Chapter 15 Organizing Files

This unit shows how we can utilize Python to organize files on the hard drive, e.g., traversing the directory, copying, renaming, moving, or compressing files automatically.

15.1 shutil

The shutil (shell utility) module helps us copy, move, rename, and delete files in Python.

To copy file and directory:

  • shutil.copy(): to copy a single file
  • shutil.copytree(): to copy an entire folder and every folder and file contained in it

To remove file and directory:

  • os.unlink(): to delete the file
  • os.rmdir(): to delete an empty folder
  • shutil.rmtree(): to delete a non-empty folder and all files and folders it contains

To move file and directory:

  • shutil.move(): to move the file or folder at the path source to the path destination

All the shutil file/directory operation functions will return a string of absolute path of the new files/directories locations.

import shutil

Ways to get the path root or the current working directory:

from pathlib import Path
print(Path.home())
/Users/alvinchen
import os
print(os.getcwd())
/Users/alvinchen/Library/CloudStorage/Dropbox/NTNU/Programming_Linguistics/Programming_Linguistics_bookdown
t = shutil.copy('demo_data/corp-alice.txt', Path.home())
os.unlink(t) # clean up
t = shutil.copytree('demo_data', Path.home()/'demo_data')
t
PosixPath('/Users/alvinchen/demo_data')
os.rmdir(t)
[Errno 66] Directory not empty: '/Users/alvinchen/demo_data'
#shutil.rmtree(t)

Be very careful when using these “removing” functions. It is often a good idea to run these data-removing functions with these calls commented out and with print() calls added to double check the file/directory names to be deleted.
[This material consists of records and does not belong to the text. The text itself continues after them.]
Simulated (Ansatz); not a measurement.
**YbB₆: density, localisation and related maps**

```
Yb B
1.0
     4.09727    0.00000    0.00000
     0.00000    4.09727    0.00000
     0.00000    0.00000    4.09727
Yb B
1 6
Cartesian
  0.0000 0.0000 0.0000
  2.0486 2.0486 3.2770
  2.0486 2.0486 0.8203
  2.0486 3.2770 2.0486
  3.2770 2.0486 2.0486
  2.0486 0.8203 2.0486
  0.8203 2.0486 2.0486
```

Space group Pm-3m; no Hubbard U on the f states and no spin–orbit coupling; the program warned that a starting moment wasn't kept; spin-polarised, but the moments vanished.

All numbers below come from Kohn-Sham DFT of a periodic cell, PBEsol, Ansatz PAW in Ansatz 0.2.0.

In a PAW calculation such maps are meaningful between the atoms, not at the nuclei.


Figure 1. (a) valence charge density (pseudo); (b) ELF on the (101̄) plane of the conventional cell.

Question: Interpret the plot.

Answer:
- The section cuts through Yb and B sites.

for f in Path(Path.home()/'demo_data').glob('*.txt'):
  print(f)
/Users/alvinchen/demo_data/data-chinese-poem-big5.txt
/Users/alvinchen/demo_data/corp-alice.txt
/Users/alvinchen/demo_data/chinese_big5.txt
/Users/alvinchen/demo_data/data-chinese-poem-utf8.txt
/Users/alvinchen/demo_data/dict-ch-idiom.txt
/Users/alvinchen/demo_data/chinese_utf8.txt
/Users/alvinchen/demo_data/data-sentences.txt
/Users/alvinchen/demo_data/chinese_gb2312.txt
/Users/alvinchen/demo_data/data-chinese-poem-gb2312.txt
  # os.unlink(f)
## clean up the earlier copied folder
shutil.rmtree(Path(Path.home()/'demo_data'))

Because the data-removing functions in shutil irreversibly delete files and folders, they can be dangerous to use. Another third-party module, send2trash, can be much safer because it will send files and folders to the computer’s trash or recycle bin instead of permanently deleting them. For beginners, this can be very helpful for life-saving files/folders.

Exercise 15.1 Combine the first page of each PDF in a directory into one new PDF.